Routing - 2024.2 English

Vivado Design Suite User Guide: Implementation (UG904)

Document ID
UG904
Release Date
2024-11-14
Version
2024.2 English

The Vivado router performs routing on the placed design, and performs optimization on the routed design to resolve hold time violations.

The Vivado router starts with a placed design and attempts to route all nets. It can start with a placed design that is unrouted, partially routed, or fully routed.

For a partially routed design, the Vivado router uses the existing routes as the starting point, instead of starting from scratch. For a fully-routed design, the router checks for timing violations and attempts to re-route critical portions to meet timing.

Note: The re-routing process is commonly referred to as "rip-up and re-route."

The router provides options to route the entire design or to route individual nets and pins.

When routing the entire design, the flow is timing-driven, using automatic timing budgeting based on the timing constraints.

Routing individual nets and pins can be performed using two distinct modes:

  • Interactive Router mode
  • Auto-Delay mode

The Interactive Router mode uses fast, lightweight timing modeling for greater responsiveness in an interactive session. Some delay accuracy is sacrificed with the estimated delays being pessimistic. Timing constraints are ignored in this mode, but there are several choices to influence the routing:

  • Resource-based routing (default): The router chooses from the available routing resources, resulting in the fastest router runtime.
  • Smallest delay (the -delay option): The router tries to achieve the smallest possible delay from the available routing resources.
  • Delay-driven (the -max_delay and -min_delay options): Specify timing requirements based on a maximum delay, minimum delay, or both. The router tries to route the net with a delay that meets the specified requirements.

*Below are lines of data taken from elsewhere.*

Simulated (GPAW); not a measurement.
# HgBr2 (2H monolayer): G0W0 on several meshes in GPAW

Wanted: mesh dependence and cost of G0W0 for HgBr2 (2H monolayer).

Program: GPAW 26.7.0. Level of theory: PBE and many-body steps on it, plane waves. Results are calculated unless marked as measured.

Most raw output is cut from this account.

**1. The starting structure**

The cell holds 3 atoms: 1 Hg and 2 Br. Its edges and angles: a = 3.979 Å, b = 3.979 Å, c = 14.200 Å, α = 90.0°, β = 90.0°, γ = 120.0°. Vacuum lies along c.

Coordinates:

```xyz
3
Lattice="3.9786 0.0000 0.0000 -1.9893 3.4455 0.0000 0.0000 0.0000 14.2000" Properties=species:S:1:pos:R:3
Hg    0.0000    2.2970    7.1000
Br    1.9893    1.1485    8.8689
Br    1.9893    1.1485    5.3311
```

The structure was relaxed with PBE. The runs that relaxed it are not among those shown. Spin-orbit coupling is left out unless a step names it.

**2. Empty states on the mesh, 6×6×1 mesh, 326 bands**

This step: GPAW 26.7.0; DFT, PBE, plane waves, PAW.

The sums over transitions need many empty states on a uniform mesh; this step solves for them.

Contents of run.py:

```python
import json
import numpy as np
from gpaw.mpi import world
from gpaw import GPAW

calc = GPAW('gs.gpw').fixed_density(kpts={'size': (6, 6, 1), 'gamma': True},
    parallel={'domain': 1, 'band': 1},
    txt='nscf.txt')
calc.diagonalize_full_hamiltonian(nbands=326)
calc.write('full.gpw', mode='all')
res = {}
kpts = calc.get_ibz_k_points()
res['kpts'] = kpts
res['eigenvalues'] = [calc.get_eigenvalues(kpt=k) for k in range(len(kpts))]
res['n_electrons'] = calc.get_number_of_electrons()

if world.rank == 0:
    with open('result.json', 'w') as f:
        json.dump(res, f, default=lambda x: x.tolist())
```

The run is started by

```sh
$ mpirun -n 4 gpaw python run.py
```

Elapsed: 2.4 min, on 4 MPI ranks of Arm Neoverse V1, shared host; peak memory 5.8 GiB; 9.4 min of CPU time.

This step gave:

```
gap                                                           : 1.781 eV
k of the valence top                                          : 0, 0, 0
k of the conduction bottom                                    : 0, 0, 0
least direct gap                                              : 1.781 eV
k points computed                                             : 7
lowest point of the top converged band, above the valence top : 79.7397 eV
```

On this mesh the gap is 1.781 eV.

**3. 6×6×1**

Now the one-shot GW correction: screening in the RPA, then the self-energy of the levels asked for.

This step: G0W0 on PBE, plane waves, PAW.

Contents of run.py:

In Auto-Delay mode, the router runs the timing-driven flow with automatic timing budgeting based on the timing constraints, but unlike the default flow, only the specified nets or pins are routed. This mode is used to route critical nets and pins before routing the remainder of the design. This includes nets and pins that are setup-critical, hold-critical, or both. Auto-Delay mode is not intended for routing individual nets in a design containing a significant amount of routing. Interactive routing should be used instead.

For best results when routing many individual nets and pins, prioritize and route these individually. This avoids contention for critical routing resources.

Routing requires a one-time “run time hit” for initialization, even when editing routes of nets and pins. The initialization time increases with the size of the design and with the size of the device. The router does not need to be re-initialized unless the design is closed and reopened.